Is it true that the GREATER the #"solubility product,"# #K_"sp"#, the more soluble the salt?

1 Answer
Oct 12, 2015

The answer is true.

Explanation:

For the sparingly soluble binary salt, #MX#, we can represent its dissolution in water as:

#MX(s)# #rarr# #M^+(aq)# #+# #X^(-)(aq)#.

This is an equilibrium reaction. The #(aq)# designates the aquated ion, i.e. a metal ion or a negative ion that is aquated or solvated by several water molecules. As for any equilibrium, we can write the equilibrium reaction:

#K_(sp)# #=# #([M^+(aq)][X^(-)(aq)])/[[MX(s)]]#

Now both #[M^+]# and #[X^-]# can be measured in that there are measurable concentrations in #g*L^-1# or #mol*L^-1#, but we cannot speak of the concentration of a solid; so #[MX(s)]# is meaningless.

So now (finally!), we have, #K_(sp)# #=# #[M^+][X^-]#.

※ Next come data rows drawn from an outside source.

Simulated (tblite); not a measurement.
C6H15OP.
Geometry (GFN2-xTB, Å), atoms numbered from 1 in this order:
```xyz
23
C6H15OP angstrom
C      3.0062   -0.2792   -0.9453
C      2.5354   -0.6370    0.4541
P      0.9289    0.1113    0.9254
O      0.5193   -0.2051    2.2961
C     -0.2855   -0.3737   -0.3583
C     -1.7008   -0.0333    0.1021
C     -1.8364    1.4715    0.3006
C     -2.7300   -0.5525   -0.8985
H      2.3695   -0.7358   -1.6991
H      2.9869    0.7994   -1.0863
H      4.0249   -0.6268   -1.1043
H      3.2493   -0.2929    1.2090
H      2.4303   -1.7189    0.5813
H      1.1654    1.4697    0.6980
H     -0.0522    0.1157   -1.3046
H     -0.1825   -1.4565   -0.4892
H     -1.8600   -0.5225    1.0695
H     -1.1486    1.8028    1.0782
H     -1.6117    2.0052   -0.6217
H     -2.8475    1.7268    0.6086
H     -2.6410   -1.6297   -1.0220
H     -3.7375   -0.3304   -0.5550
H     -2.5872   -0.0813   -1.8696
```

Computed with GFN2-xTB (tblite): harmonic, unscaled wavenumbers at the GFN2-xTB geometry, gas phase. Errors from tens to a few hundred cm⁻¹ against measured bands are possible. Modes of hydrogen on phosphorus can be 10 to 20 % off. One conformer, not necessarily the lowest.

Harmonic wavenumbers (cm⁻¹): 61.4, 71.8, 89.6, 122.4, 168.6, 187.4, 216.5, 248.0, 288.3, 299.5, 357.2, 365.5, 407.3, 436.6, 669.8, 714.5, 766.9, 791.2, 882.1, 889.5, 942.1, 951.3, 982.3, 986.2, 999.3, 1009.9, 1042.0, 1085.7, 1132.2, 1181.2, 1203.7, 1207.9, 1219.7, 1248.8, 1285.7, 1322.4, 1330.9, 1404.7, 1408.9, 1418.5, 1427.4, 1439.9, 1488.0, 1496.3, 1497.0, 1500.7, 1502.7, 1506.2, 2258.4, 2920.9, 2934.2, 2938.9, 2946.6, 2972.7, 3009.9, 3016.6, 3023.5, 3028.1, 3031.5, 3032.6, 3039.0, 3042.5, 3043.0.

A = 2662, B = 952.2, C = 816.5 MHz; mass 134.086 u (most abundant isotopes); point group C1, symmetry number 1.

This solubility expression (the solubility product!) is dependent solely on temperature (a hot solution can normally hold more solute than a cold one). #K_(sp)# constants have been measured for a great number of sparingly soluble salts, and assume standard laboratory conditions.

Because it is a constant, the greater the #K_(sp)#, the more soluble the solute. Note that #K_(sp)# expressions do not differentiate as to the source of the #M^+# and #X^-# ions. The salt should be less soluble in a solution where #X^-# ions were already present.